2. Swing Time, Zadie Smith
Another near perfect novel from the indomitable Zadie Smith. What amazes me most about her writing is how unfamiliar I am with the characters and settings (which vary greatly book to book) and yet how effortlessly I am swept away into those strange worlds with a seamlessness that reads as easy and natural as sharing a chat with a close friend. She is an incredibly talented writer with skill that speaks to hard work and intricate attention to detail. This novel is about friendship, music, roots, tribe, and freedom. It moves effortlessly from two young girls in northwest London, to a pop star in West Africa without skipping a beat. There is a sense of rhythm and movement to her writing that makes it feel quick and close to the skin, a masterful technique. Nobody handles dialog and cadence with such skill.
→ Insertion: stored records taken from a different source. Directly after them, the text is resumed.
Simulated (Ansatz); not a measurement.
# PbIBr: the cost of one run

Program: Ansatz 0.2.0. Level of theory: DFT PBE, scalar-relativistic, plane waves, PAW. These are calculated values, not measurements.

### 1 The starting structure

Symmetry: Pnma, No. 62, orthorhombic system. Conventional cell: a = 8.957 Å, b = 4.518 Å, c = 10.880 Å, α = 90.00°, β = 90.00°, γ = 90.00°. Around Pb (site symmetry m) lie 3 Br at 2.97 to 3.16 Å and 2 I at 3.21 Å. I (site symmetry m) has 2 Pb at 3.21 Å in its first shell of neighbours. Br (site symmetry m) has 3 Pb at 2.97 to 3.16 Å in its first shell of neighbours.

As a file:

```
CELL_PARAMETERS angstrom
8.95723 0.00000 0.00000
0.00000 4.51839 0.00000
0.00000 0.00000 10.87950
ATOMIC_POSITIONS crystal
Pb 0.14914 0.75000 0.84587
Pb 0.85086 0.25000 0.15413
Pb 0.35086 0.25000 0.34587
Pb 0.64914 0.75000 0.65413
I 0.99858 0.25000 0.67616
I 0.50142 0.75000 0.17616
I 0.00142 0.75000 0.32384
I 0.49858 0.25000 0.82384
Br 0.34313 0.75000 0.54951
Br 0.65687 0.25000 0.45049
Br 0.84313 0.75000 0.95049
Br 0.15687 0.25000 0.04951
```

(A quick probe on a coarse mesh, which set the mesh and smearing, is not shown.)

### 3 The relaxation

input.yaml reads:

3. The Buried Giant, Kazuo Ishiguro
A couple sets off across a troubled land of mist and rain in the hope of finding a son they have not seen in years. This amazing novel by 2017 Nobel Laureate Kazuo Ishiguro is a rather savage adventure for the heart. I found myself terrified while reading this book. A vivid sense of how easily even the most cherished things can be lost, and how over time even those losses can be forgotten, pervade this tale. At times the fear of being somehow misplaced in time creeps off the page and into the reader’s heart, CHILLING! This book explores the question, what would we be left with if everything we love, all the things that make us who we are and give our life direction and meaning, just simply slipped away beneath the dark waters of time?
4. The Red-Haired Woman: A Novel, Orhan Pamuk
A fable of Fathers and Sons, and a mysterious and enchanting look at tradition, responsibility, romance, and family. I liked how hard it was to like the main character, and yet how much of myself I saw in him and his often selfish and impulsive actions. And I loved the thread of inevitability, plain to the reader but often hidden from our narrator, that tugged straight through the man’s entire life. Perhaps such threads are tugging at our own lives. Orhan is a Nobel in Literature winner and best selling author from Istanbul, Turkey, and I am obsessed with his work.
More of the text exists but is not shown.